There’s the clank of a cash register. A jangle of coins. A tearing of till receipts. A loping bassline, built on just eight notes. And finally, David Gilmour’s opening gambit (‘Money! Get away…’). So begins Pink Floyd’s first true international signature tune and their ticket to the stadium league.
Nobody could have predicted those impending plaudits when Roger Waters arrived at Abbey Road in June 1972 with the bones of the song: an awkward 7/4 composition that tested both Nick Mason and guesting tenor saxophonist Dick Parry.
“It’s Roger’s riff,” noted Gilmour. “Roger came in with the verses and lyrics for Money more or less completed. We made up middle sections, guitar solos and all that stuff. We also invented some new riffs – we created a 4/4 progression for the guitar solo and made the poor saxophone player play in 7/4.”
“Occasionally,” Waters reflected, “I would do things and Dave would say, ‘No, that’s wrong. There should be another beat. That’s only seven’. I’d say, ‘Well, that’s how it is’. A number of my songs have bars of odd length. When you play Money on an acoustic guitar, it’s very much a blues thing.”
For the studio take, Waters would re-record the sound effects that he had originally created in his garden shed by throwing coins into a bowl used by his wife for mixing clay, while Mason drilled holes into old British pennies and threaded them onto strings to create a distinctive metallic chink.

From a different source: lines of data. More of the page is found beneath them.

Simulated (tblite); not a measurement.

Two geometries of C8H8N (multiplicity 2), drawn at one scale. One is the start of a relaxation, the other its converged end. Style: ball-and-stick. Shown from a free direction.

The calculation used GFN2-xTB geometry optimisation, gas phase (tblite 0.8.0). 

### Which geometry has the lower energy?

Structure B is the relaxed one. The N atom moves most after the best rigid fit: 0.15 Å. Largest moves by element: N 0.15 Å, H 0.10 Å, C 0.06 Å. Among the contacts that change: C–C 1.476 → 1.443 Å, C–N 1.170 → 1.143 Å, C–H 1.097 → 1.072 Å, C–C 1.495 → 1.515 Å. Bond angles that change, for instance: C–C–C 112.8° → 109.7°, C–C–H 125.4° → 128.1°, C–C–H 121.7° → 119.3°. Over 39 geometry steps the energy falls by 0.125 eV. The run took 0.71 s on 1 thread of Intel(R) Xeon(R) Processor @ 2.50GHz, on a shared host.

Yet the song’s most dazzling moment came from Gilmour. Though the guitarist would self-deprecatingly refer to Money as “nice white English architecture students getting funky”, there was searing soul in his solo, which adrenalises the song at the three-minute mark then drops its effects for the ‘dry’ section at 3:48.
While Floyd’s management quickly identified Money as a potential “monster hit”, the band members themselves were ambivalent, feeling that the tricky time signature would hold it back, and also envious of Led Zeppelin’s refusal to issue singles or pander to radio.
“We didn’t think anything would happen with Money,” noted Rick Wright. “And suddenly, it just did.”
And how. Released on May 7, 1973 – two months after parent album The Dark Side Of The Moon had topped the Billboard chart – Money climbed to No.13 in the US, announcing Floyd as rock heavyweights and making Waters’s wealth-baiting lyric ring a little hollow. With Money in their locker, the band found themselves harangued at shows across the planet.
“It was quite a shock,” Gilmour said, “to be confronted with people down the front all screaming for us to play Money – when previously our slightly more reverential audiences were sitting in absolute silence waiting to hear the next pin being dropped.
Unusually, Money was re-recorded by Gilmour in 1981 for the Pink Floyd compilation album, A Collection of Great Dance Songs. The band had recently signed to Columbia Records, but Capitol still held the US rights to the original 1973 studio version of The Dark Side of the Moon and flatly refused to license Money to their rival.
To bypass this roadblock, Columbia asked the band to re-record the track from scratch, but Gilmour and Waters weren’t talking, and Mason and Wright weren’t available, so the guitarist re-recorded the song from scratch, playing every part himself apart from the saxophone, which was reprised by Dick Parry.
Gilmour’s new version was as faithful a reproduction as he could manage, although his drums lacked Mason’s swing and the bass felt rather perfunctory compared to Waters’ more swaggering original.
Fifty years on from Money‘s emergence, Waters got his own back, releasing an unexpected new version as part of his Redux re-recording of The Dark Side Of The Moon.
Gone was the original’s lively rhythm, replaced by a slow, brooding acoustic arrangement. Gone was the original’s most iconic instrumentation – Gilmour’s guitar and Parry’s saxophone – replaced by spooky strings and a foreboding piano. Gone was Gilmour’s voice, replaced by a gravelly new vocal from Waters. And the midsection now contained an apocalyptic spoken-word poem.
“The original Dark Side of the Moon feels in some ways like the lament of an elder being on the human condition,” said Waters. “But Dave, Rick, Nick and I were so young when we made it, and when you look at the world around us, clearly the message hasn’t stuck. That’s why I started to consider what the wisdom of an 80-year-old could bring to a reimagined version.”